Petitioners seek to justify their actions on the grounds that their dealings with Luria were based on sound business judgment. They claim they dealt with Luria only because it was the best in the business. If this argument were accepted under the circumstances of this case, it would open a large loophole in our antitrust laws. Furthermore, the evidence indicates that the decision to direct business toward Luria and away from other broker-dealers was activated by more than pure business motives. The Commission acted entirely within its discretion in choosing not to accept this attempted justification. Federal Trade Commission v. Motion Picture Advertising Service Co., supra, 344 U.S. at page 395, 73 S.Ct. 361.
We have reviewed the evidence relating to the foreign market and Luria's agreement with OCCF. There is substantial support for the Commission's conclusion that Luria's practices here were also in violation of Section 5 of the Federal Trade Commission Act and must be enjoined in order to open the market to competition.

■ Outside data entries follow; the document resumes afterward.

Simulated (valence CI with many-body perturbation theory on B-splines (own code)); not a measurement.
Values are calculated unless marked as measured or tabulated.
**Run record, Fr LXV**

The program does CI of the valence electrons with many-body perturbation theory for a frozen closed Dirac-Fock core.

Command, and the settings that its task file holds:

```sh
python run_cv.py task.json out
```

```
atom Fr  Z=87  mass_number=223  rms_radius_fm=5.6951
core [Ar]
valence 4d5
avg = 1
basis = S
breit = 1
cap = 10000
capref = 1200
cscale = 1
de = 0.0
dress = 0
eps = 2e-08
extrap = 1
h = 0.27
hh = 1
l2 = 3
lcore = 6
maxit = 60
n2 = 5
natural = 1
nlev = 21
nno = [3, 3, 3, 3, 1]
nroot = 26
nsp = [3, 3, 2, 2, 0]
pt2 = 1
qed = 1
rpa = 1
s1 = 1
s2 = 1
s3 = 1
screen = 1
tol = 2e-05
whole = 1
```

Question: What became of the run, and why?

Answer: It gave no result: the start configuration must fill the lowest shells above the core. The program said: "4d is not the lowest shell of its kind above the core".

Several of petitioners' objections are directed at the Commission's order. Paragraph 1 of the order which prohibits Luria from acting as the exclusive or substantially exclusive broker for any of the plants of the petitioning mills is challenged on the grounds of vagueness and ambiguity. Paragraph 2(b) prohibits the petitioning mills, for a period of five years, from purchasing more than 50 percent of their annual scrap needs from Luria unless 'scrap adequate in quantity and quality is not available from other suppliers on terms which are substantially similar and competitive.' Petitioners attack the 50 percent limitation as arbitrary. They also claim surprise contending that they had no prior notice of the specific limitation and further challenge the order on the grounds that it is an improper affirmative command.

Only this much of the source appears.